Birds are amazingly resourceful and intelligent; crows are some of the craftiest critters aloft. People have marveled at their clever antics for millennia.
A good example is the carrion crow of Sendai City, Japan. These crows thrive on locally abundant walnuts, but they have a tough time cracking them open. So the birds perch on traffic lights with walnuts held in their beaks. When a red light stops the traffic, the birds fly down, position the walnuts in the path of the traffic and return to their vantage point. The light turns green, the traffic resumes, and the walnuts are crushed by tires passing over them.
As soon as the light turns red again, the crows return to the pavement to claim their food.
Clarence Stevens recounts amusing crow stories in his book “Birding in Metro Halifax.” (Nimbus, 1996). Linda Payzant, a Halifax birder, described a clever trickster: a crow, observing a gull eating something on a rooftop, sneaked up behind the gull and plucked at its tail feathers. When the gull turned, the crow retreated, then advanced and pecked again when the gull returned to its meal. The gull turned again; the crow retreated again. A third time, the crow pecked the gull’s tail feathers and the gull lost patience. Forgetting the food, it flew at the crow, but the crow was ready: flying up over the gull and swooping down, the crow claimed the prize and flew off.

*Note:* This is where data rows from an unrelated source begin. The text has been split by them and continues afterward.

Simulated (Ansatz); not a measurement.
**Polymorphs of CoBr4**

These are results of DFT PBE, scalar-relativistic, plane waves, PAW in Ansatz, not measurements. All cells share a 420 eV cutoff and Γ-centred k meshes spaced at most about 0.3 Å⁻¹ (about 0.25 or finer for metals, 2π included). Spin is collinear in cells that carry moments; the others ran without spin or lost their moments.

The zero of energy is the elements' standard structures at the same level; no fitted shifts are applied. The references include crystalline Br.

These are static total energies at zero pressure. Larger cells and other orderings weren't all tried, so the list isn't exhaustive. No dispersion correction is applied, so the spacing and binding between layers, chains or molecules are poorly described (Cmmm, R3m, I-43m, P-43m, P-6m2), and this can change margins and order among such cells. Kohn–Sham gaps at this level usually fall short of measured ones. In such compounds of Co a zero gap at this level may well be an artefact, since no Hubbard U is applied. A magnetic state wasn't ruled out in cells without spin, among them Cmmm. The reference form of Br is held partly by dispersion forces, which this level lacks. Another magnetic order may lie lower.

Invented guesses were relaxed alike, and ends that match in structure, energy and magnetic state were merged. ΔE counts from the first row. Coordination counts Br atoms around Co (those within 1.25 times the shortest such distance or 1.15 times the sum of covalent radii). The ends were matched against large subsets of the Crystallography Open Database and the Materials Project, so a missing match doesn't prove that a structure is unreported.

When I was a young boy growing up in Michigan, friends had a pet crow they had raised after it fell out of its nest as a baby. The crow followed them everywhere, and could talk. Although it’s illegal to raise wild birds or animals unless you are properly licensed, stories abound of pet crows that can talk. These stories often mention the crow’s mischievous sense of humor, and that they delight in teasing their owners. Even among humans, a clever sense of humor is associated with intelligence.
But resourceful problem solving isn’t limited to crows. Barn swallows were reported nesting inside a Costco warehouse in Wisconsin. Barn swallows like to nest in barns and buildings because their human neighbors help discourage predators. What’s so remarkable about this pair is that they learned to let themselves in and out of the warehouse by flying in front the motion detecting switch to activate the doors. Their behavior made them a community favorite.
One of my favorite examples of bird savvy was a YouTube video showing a green heron that had learned to fish using bait. These pint-sized cousins of great blue herons hang out where they can watch for fish, which they deftly skewer with their bills. But this heron got tired of waiting and flew to a park bench nearby where someone was feeding bread crumbs to the gulls. He picked up a bread crumb, returned to his perch and dropped it in the water. Soon a fish came to the surface to check out the crumb. In the blink of an eye. it was lunch for the crafty heron.
Birds may not be able to open a can or read a newspaper, but they have their own priorities and problems to solve. When it comes to survival, they can be surprisingly inventive.
Being called a “bird brain” may not be such a bad thing.